I’ve been advised that the name of the convention was Chicon, not ChiCon, and have corrected previous posts.

Still have some panel writeups to complete, probably not until tomorrow.

Chicon 7: Hugos and After

The Hugo Awards were presented this evening at Chicon 7 in Chicago, and have been well-reported elsewhere (Facebook, Twitter, Fictionmags, and of course Locus Online), so I don’t need to recount the winners. My perspective was a little different this year, not having a guest invitation from one of the Locus crew to the pre-ceremony reception for the nominees, where they usually serve decent hors d’oeuvre and provide drink tickets. (Actually, to be specific, in the past ten years I was a nominee myself twice, so got in; three of those 10 I didn’t attend; so there were five times I got in as a guest of Liza or Gary or one of the others. This year Liza and Gary took other guests.) So this year I got in line with everyone else and ended up six rows from the back in a hall that filled to capacity, with overflow sitting on the floor around the edges… Given the perspective, I saw virtually the entire event on the screens at the ends of the stage, rather than directly; there were too many heads in front of me, and the stage was too far away.

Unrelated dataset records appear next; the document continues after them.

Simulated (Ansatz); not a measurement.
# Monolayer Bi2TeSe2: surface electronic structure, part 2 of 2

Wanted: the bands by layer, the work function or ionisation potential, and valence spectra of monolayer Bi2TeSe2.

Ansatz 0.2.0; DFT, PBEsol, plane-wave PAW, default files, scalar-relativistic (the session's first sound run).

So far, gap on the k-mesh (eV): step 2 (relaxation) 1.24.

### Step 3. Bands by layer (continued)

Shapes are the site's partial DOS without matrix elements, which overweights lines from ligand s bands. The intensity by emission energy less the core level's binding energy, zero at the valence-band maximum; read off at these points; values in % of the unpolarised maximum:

John Scalzi kept things moving along though many of the acceptance speeches were rather lengthy. My partner stayed back at his son’s condo and watched the event via Ustream, which, as quickly became known, cut off the show about half way through as the movie clips ran for supposed copyright infringement. So they, and many others at home, missed the last part of the show, with all the most important categories.

On the other hand, they did see Locus win, which was gratifying for everyone concerned since this was the first time Liza and crew won on their own, since Charles Brown died, and especially since rules changes to the Hugo category definitions, proposed last year and ratified this year, apparently rule out Locus (and a couple other perennial nominees) from this category forever more. It was nice that Liza mentioned, among two dozen other editors and contributors, me, as the ‘illustrious’ website designer.

I did not make it up to any of the parties (and the Hugo Losers party was strictly barred from anyone not specifically invited), mainly due to the long lines at the elevators, not to mention the hot and crowded conditions on the party floors that I’d already experienced the night before. I did mingle with the winners in the ceremony hall for a while, then mosey through the Big Bar several times, but then eventually came up to the room to write this.

It was mentioned to me today that my new site,, might qualify next year in the ‘related book’ category, which can include websites (such as this year’s winner). Hmm. I noticed among the statistics released post-ceremony that it took only 34 nominations to get an item onto the final ballot in that category this year. Hmm.

Tomorrow morning I check out and fly home. I didn’t get a post written last night, and have mostly panel reports from yesterday and today still to write up. I’ll get to those in the next couple days.

And I’ll also be updating with all the awards results from this weekend — Hugo, Chesley, Carl Brandon, Golden Duck, etc., soon.

Chicon 7 Friday

Today’s late night report on Chicon 7 Day 2, because if I don’t do it tonight I won’t get to it–

More panel browsing today. The two I heard the most of were on short fiction and on ‘filling’ the magazines. The former I attended in part to put faces to names of people I’d never met – Rachel Swirsky, Mur Lafferty, and Niall Harrison. I did meet Niall briefly, and appreciated his comments about the site and the new awards site. The latter panel was an interesting discussion focusing largely on the differences between print ‘zines and e-zines, and the highlight of that event was meeting for the first time Rich Horton, long-time Locus magazine short fiction reviewer (who along with Gardner Dozois succeeded me in that role 11 year ago), whom I had never met before.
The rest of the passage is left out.